Mcelrath v. Kalanick, No. 181-2019 (Del. Jan. 13, 2020). 

This case exemplifies the Delaware courts’ approach to examining demand futility. In 2016, Uber Technologies, Inc. (“Uber”) acquired Ottomotto LLC (“Otto”), a company started by a contingent of employees from Google’s autonomous vehicles group, in order for Uber to gain expertise in developing autonomous vehicles. The shareholder-plaintiff brought a claim, on behalf of Uber, against some of Uber’s directors. The plaintiff alleged that Uber’s directors ignored the risks presented by Otto’s alleged theft of Google’s intellectual property, which eventually led to Uber paying a settlement of $245 million to Google and terminating its employment agreement with Otto’s founder.

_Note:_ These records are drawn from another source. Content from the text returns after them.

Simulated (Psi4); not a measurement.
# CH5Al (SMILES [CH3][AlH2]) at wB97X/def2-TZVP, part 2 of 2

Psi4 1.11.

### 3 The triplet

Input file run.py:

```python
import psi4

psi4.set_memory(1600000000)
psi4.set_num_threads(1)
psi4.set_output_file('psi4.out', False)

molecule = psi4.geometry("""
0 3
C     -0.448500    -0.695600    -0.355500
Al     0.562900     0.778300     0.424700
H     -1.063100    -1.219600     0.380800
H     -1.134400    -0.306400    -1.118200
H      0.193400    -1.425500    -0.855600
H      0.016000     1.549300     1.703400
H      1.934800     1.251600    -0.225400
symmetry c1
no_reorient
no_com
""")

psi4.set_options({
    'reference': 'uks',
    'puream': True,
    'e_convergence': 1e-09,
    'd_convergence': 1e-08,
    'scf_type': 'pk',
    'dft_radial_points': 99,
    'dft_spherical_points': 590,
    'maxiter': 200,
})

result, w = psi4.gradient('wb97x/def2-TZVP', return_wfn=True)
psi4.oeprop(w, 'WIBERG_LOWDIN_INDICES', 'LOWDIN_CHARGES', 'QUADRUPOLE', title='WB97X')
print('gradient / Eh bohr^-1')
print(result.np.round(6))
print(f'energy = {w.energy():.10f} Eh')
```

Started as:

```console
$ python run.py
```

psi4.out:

The plaintiff argued that the directors should have informed themselves of the results of a report prepared by a forensic investigative firm hired by Uber to conduct due diligence on Otto. The report uncovered that Otto employees had misappropriated Google’s intellectual property. More specifically, the plaintiff contended that the directors were on notice to review the report. The directors should not have relied on the representations of then-CEO Travis Kalanick to acquire Otto because Mr. Kalanick had repeatedly flaunted laws applicable to Uber. Plaintiff also alleged that the directors were on notice because of unusual indemnification provisions in the merger agreement between Uber and Otto that protected Otto from liability for some of its disclosed bad acts and misstatements. Finally, the plaintiff claimed that the directors had notice to inquire about the results of the report because they were aware that Uber had requested the forensic investigative firm to prepare the report. 

The Delaware Supreme Court affirmed the Court of Chancery’s dismissal of the plaintiff’s complaint because the plaintiff had failed to allege that a majority of Uber’s directors was not disinterested or independent. The Supreme Court held that the mere fact that Kalanick had appointed a director in a control dispute to the Uber board did not lead, without more, to the inference that that director was interested or not independent of Kalanick. In addition, Uber has an exculpatory charter provision, which shields its directors from liability for breaches of the duty of care, meaning that the otherwise disinterested and independent directors could be liable only for intentional misconduct. The plaintiff’s complaint and documents incorporated by reference reflected that the directors discussed the diligence prepared by the forensic accounting firm, were told that the diligence was “OK,” and noted the possibility of litigation with Google. The Supreme Court also found that the directors could have reasonably relied on Mr. Kalanick’s representations because Uber’s alleged past violations of laws under his leadership did not involve intellectual property, and Mr. Kalanick did not have a history of lying to the board. The Supreme Court therefore held that “[a]though there might have been reason to dig deeper into Kalanick’s representations about the transaction, the board’s failure to investigate further cannot be characterized fairly as an ‘intentional dereliction’ of its responsibilities.”